Anomalous spin-lattice coupling in a 2D antiferromagnetic semiconductor revealed by surface acoustic Rayleigh waves

TL;DR

This study reveals a giant magnetoelastic effect in a 2D antiferromagnetic semiconductor, NiPS3, where magnetic order significantly alters surface acoustic phonon velocities, demonstrating the interplay between magnetism and lattice dynamics.

Contribution

It provides the first experimental observation and theoretical analysis of surface acoustic wave anomalies across the magnetic transition in a 2D antiferromagnetic material.

Findings

Surface Rayleigh wave velocity softens by 5.5% below Neel temperature.
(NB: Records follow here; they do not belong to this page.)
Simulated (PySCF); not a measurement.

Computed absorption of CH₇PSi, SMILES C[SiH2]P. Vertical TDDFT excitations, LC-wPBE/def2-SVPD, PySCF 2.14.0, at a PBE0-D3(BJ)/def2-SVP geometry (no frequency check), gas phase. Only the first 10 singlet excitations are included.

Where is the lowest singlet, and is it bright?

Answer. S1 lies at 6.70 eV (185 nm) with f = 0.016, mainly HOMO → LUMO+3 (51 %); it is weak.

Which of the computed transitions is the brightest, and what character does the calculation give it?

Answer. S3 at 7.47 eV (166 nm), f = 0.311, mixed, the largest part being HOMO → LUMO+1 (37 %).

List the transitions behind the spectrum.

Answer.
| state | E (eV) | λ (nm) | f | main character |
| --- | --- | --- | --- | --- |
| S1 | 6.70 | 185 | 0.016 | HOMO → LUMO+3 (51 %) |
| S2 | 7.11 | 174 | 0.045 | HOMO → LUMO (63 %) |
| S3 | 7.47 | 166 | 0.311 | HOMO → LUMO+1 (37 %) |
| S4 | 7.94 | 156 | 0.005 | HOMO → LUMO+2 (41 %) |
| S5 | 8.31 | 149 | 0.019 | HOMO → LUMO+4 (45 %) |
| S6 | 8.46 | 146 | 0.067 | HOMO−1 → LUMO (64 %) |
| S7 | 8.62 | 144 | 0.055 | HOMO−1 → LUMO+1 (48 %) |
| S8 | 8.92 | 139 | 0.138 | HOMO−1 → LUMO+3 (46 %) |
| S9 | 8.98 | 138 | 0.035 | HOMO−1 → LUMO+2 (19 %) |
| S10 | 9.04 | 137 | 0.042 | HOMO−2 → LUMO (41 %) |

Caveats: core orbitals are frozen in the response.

Giant magnetoelastic renormalization of elastic constants occurs due to magnetic order.

First-principles calculations match experimental dispersion and shifts.

Abstract

Magnetic order in van der Waals magnets can strongly influence their lattice dynamics, yet how this interaction manifests across different phonon length scales remains unclear. Optical phonons probe bond-scale exchange modulation and short-range spin correlations, whereas long-wavelength acoustic modes couple to uniform strain fields and are sensitive to the renormalization of the macroscopic elastic tensor associated with long-range magnetic order. Experimentally accessing these low-energy acoustic excitations in low-dimensional crystals is challenging due to their low energies and the small lateral dimensions of exfoliated samples. Here, we employ angle-resolved Brillouin-Mandelstam scattering spectroscopy to investigate the surface acoustic phonon spectrum of exfoliated NiPS3 thin films across their antiferromagnetic transition temperature. Our results show a single Rayleigh surface mode whose phase velocity exhibits a pronounced 5.5% softening upon cooling through the Neel temperature. This anomaly reflects a giant magnetoelastic renormalization of the long-wavelength elastic constants triggered by the onset of zigzag antiferromagnetic order. First-principles calculations of the full elastic tensor, combined with continuum finite-element modelling of the NiPS3/SiO2/Si heterostructure, reproduce both the Rayleigh-wave dispersion and its magnetic-order-induced shift. The obtained results reveal how microscopic exchange interactions shape macroscopic mechanical properties in two-dimensional antiferromagnetic semiconductors, providing a basis for lattice-controlled magnetism and magnetically tunable phononic, magnonic, and strain-mediated spintronic device concepts.